The premise of Touch (TV) seems simple on the surface: we are all connected in one form or another. The butterfly effect; beating its wings a world away to kick off a snowstorm in Albuquerque. While this premise has been done before, it seems that this show, above all, is about heart. And if the crusty, hardened hero Jack Bauer wrung some tears out of you in eight seasons of 24, you can bet that Kiefer Sutherland’s Martin Bohm will really tug at your heart strings in this.

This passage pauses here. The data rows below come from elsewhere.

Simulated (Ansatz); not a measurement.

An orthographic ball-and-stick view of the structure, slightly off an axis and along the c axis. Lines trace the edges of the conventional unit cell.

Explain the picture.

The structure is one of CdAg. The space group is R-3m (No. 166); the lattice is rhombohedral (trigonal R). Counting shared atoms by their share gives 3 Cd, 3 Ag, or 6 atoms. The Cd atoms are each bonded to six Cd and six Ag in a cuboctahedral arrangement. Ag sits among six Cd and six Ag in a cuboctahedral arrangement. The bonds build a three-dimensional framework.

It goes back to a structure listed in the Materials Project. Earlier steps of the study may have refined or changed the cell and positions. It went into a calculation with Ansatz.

Martin (Kiefer Sutherland) is the epitome of a man who’s taken one too many licks in life, yet soldiers on despite it. He’s a former high paid reporter reduced to a baggage handler at JFK airport after the death of his stock-broker wife in the Trade Center on 9-11. His 11 year old son, Jake (David Mazouz) is mute and shows all the signs of being severely autistic. He refuses to be touched by anyone, and spends his days scratching number sequences into a jillion notebooks, when he isn’t climbing cell towers or taking apart cell phones.
Martin is clinging to his life by his fingernails, desperate for a way to connect to his son like any father would. He sees other children interacting with friends and their parents and envies them. But Jake’s severe regression and tendency to wander off has caught The Eye of the state.
Enter Clea Hopkins (Gugu Mbatha-Raw), a social worker who has surprisingly little knowledge of severely autistic kids. I was surprised that for all she knew of Martin’s case, when she comes to observe Jake at home, the first things she does is try to touch him. Of course, she thinks the kid is better off in State hands.
Meanwhile, the “red thread” of fate or whatever you want to call it, is weaving around the people around the Bohms. Jake keeps seeing the numbers 318 everywhere; on a bus, on clocks, in dates. He also produces the Fibonacci sequence to perfection which dictates the ratios found in nature’s patterns.
In this episode, it is a cell phone that is the catalyst: skipping around the world from New York, London, Ireland, Iraq and Japan, like some bizarre form of Pay it Forward. People record messages, a budding vocalist records a song that earns her a following in Japan. The phone’s owner’s last remaining photos of his deceased daughter catch up with him on a jumbo-tron in Tokyo, and somehow, the phone even prevents a young Iraqi boy from becoming a suicide bomber.
Now, while this all seems a bit convoluted, The Emotions of these minor characters are poignant and vivid, even though we see them in little more than snapshots. Martin starts to see the patterns his boy is trying to show him, and seeks help in the form of Arthur Teller (Danny Glover), a mathematician who believes Jake is tapped into something bigger than anything Martin can imagine. The question is, what does he do with this new knowledge? Act – or ignore it?
Martin even connects, via Jake, with the firefighter who tried to save his doomed wife in the Towers on 9-11, but of course, like any good magic act, all of the dominoes in this game don’t fall together until the end.
All of the ripples (and people) around the world, set into motion by this little boy’s vision have the potential to be very interesting, if they don’t spend too much time delving into quantum entanglements, string theory and all the other higher sciences that will leave viewers scratching their heads. The emotionally driven drama will be what viewers can sink their teeth into, invest in and keep coming back for more.
At the center of this is a father and son, trying to connect as they become involved in the current of unfolding events, and Sutherland is more than believable in that role. His emotions drag you in and hold you taught, hoping, like he does, that in some way the little ‘wins’ will add up to something worthwhile. Mazouz has a quiet intensity about him, making the most of his scenes with little physical expression.
As Sutherland has said, like Jack Bauer, Martin will “never really win, never get what he wants out of his relationship with Jake.” But we can always hope, can’t we?
And hope, I think, is really what this show is about.